Wash. AG wants more study of hedging strategies of utility companies

By Bryan Cohen | Mar 22, 2013

SEATTLE (Legal Newsline) - Washington Attorney General Bob Ferguson announced Thursday his office would recommend that the Washington Utilities and Transportation Commission continue looking into the hedging strategies used by utility companies to purchase natural gas.

Ferguson's Public Counsel Division also recommended the WUTC order certain hedging costs not to be passed onto customers. Natural gas market prices fluctuate daily and utilities use hedging to lock in prices for future purchases to avoid some of the fluctuation. If prices are higher than the market price when the gas is delivered, the difference is considered a loss.

The four companies that provide natural gas in Washington, Northwest Natural Gas, Cascade Natural Gas, Avista Utilities and Puget Sound Energy, reported net losses of at least $860 million between November 2002 and October 2012.

Approximately $800 million of the net losses occurred in the last five years. Natural gas costs, including hedging costs, are passed directly to ratepayers, forcing them to pay the full burden of the losses.

Assistant Attorney General Lisa Gafken said the division is concerned that customers were harmed by the hedging practices of the four companies. Current hedging contracts may also expose consumers to substantial losses in the future. Gafken said Ferguson's office questions whether nearly $1 billion is a reasonable price for Washington ratepayers to pay for the stability of prices.

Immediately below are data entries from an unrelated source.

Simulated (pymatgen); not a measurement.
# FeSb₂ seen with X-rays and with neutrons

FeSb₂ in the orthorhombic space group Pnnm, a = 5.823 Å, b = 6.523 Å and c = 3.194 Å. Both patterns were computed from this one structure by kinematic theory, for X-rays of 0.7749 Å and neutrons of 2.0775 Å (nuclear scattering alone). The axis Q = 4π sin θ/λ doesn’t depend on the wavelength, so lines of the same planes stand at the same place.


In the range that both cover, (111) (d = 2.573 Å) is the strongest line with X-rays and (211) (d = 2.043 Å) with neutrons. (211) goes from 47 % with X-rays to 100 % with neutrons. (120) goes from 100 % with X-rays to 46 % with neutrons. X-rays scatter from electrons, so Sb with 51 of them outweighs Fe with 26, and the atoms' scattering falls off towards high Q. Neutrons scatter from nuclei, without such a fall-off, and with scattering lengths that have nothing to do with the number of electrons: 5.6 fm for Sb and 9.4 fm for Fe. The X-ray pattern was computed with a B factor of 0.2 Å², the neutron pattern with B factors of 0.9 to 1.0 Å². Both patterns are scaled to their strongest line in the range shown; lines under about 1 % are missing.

In October, the WUTC ordered an initial inquiry into the natural gas purchasing and hedging practices by the four companies that provide natural gas service in Washington. The commission will decide during a meeting on Friday whether or not to continue looking into the companies.

Ferguson's office recommends that the WUTC continue the inquiry to determine if there is a basis to order that some of the hedging costs not be passed to consumers. The office recommends the WUTC place a moratorium on companies from entering into new hedging arrangements until analysis can occur and company practices can be improved to minimize costs.

The division said multiple issues merit a further look, such as what percentage of gas supply should be hedged, how long in advance companies should hedge and how to effectively address market fluctuations.